Old Japanese wagons are downright bitchin’, but they can also be a bitch to find parts for. We wanted some no-hassle off-the-shelf parts that were guaranteed to fit. Unfortunately for us, the MX72 isn’t exactly a common platform for aftermarket goodies here in the States. When all else fails, though, going with an old school JDM giant is a pretty good bet. Tokico‘s been around since 1937 and, wouldn’t you know it, they’ve got plenty of support for old Toyotas and other nostalgics as well.
A couple of weeks later, the UPS man dropped off a fresh new set of Tokico blues. What followed was a moderate-difficulty upgrade that almost anyone can do, with only one instance of blood drawn when an errant alligator lizard ran into the garage (technically not part of the install).
One of the first things J-tin owners do is lower their ride and we were no different. In our haste to go low, we threw on a set of RS-R Ti2000 Down Springs ordered from Japan. Meant for a Mark II Wagon, RS-R doesn’t sell them in the US.
Why go through the trouble? First, because you should never heat your springs to compress them, unless you enjoy the danger and excitement of having random, snap-prone weak spots in your coils. We couldn’t very well cut the stock springs either because my own personal philosophy forbids me from making any irreversible changes – hey, you might see this 1986 Cressida Wagon at a Concours D’Elegance in 20 years, you never know!
Coupled with ancient stock shocks, however, the car heaved like an ocean liner over every minor road irregularity in its path. This meant the tires weren’t maintaining surefooted contact with the road (rather unsafe) and that we had to constantly supply passengers with Dramamine and sick bags. The Tokico HP Series, known as “Tokico blues” due to their trademark color, are an inexpensive performance option that’s stiffer than stock yet not kidney jarring – perfect for our daily driven JNC Wagon.
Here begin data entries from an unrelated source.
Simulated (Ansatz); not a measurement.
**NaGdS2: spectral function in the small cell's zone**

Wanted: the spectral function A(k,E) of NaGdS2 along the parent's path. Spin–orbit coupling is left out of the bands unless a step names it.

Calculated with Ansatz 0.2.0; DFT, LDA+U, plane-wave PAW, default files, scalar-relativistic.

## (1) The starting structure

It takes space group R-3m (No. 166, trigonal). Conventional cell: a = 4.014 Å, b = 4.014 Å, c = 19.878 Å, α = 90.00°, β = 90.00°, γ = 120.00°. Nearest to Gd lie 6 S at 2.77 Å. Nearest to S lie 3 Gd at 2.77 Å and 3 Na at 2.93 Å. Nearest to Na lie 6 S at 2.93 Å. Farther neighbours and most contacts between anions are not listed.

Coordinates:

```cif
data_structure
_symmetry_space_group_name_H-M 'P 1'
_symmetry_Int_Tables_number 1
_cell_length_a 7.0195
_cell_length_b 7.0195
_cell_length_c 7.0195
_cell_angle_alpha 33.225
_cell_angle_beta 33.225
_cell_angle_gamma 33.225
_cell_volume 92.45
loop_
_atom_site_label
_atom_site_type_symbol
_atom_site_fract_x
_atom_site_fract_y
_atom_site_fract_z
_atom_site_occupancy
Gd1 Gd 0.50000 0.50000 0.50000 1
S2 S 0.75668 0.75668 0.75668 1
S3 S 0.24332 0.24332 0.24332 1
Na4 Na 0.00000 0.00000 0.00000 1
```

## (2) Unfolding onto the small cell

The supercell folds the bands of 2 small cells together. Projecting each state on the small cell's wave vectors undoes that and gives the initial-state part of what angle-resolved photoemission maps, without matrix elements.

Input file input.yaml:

As part of our ongoing doctrine to do the easy part first, we started with the rears. This was beyond simple. Only two fasteners held each rear shock in place. The lower ends were easily accessible from under the car and we didn’t even need to take the wheels off.
The fasteners on top were accessed from inside the car – an unfortunate turn of events, because that meant dealing with trim. In our case, several of the plastic screws holding the taligate sill were stripped and had to be drilled out. Destroying this kind of stuff on an old car is always a scary proposition, especially when they’re in odd colors like our 80s-tastic blue.
You never know what you can still get from Toyota and we’ve found that sometimes they’ll discontinue all colors but black. Luckily, we discovered that blue screws were still available from Cabe Toyota for a buck a piece, but we’ll have to wait till our order comes in to see if the color actually matches.
Peeling back the carpet revealed the shocks’ two access panels (by the wheel wells) and a long-lost Lego sword from the previous owner. We took the opportunity to vacuum up some assorted food particles that had been fermenting long enough to spawn their own offspring.
Wrenching on the shock’s lock nut simply spun the piston shaft freely. Fortunately, the wise ones at Toyota notched the shaft so we could use a large-ish flathead screwdriver to hold it in place. Similarly, the Tokicos have a squared off tip you can use vise-grips on.
The Tokicos came with all new bushings, retainers, locators (a beveled ring that helps center the shock) and nuts, along with an easy-to-read diagram showing the proper order in which to shishkabob them along the shaft. A few turns of the wrench later and we were done.
Here’s what it looks like now up Cressida’s skirt. That MkI Supra rear axle is a direct bolt-in as long you cut your lateral bar or get an adjustable one like our TC Sportline unit.
The fronts were a tad tricker and required the removal of the entire strut. However, the first order of business was taking the brake hose out of its perch on the strut. Now, I know I said I’d never make any irreversible changes, but thanks to this surprisingly poor design we had to violate the Prime Directive.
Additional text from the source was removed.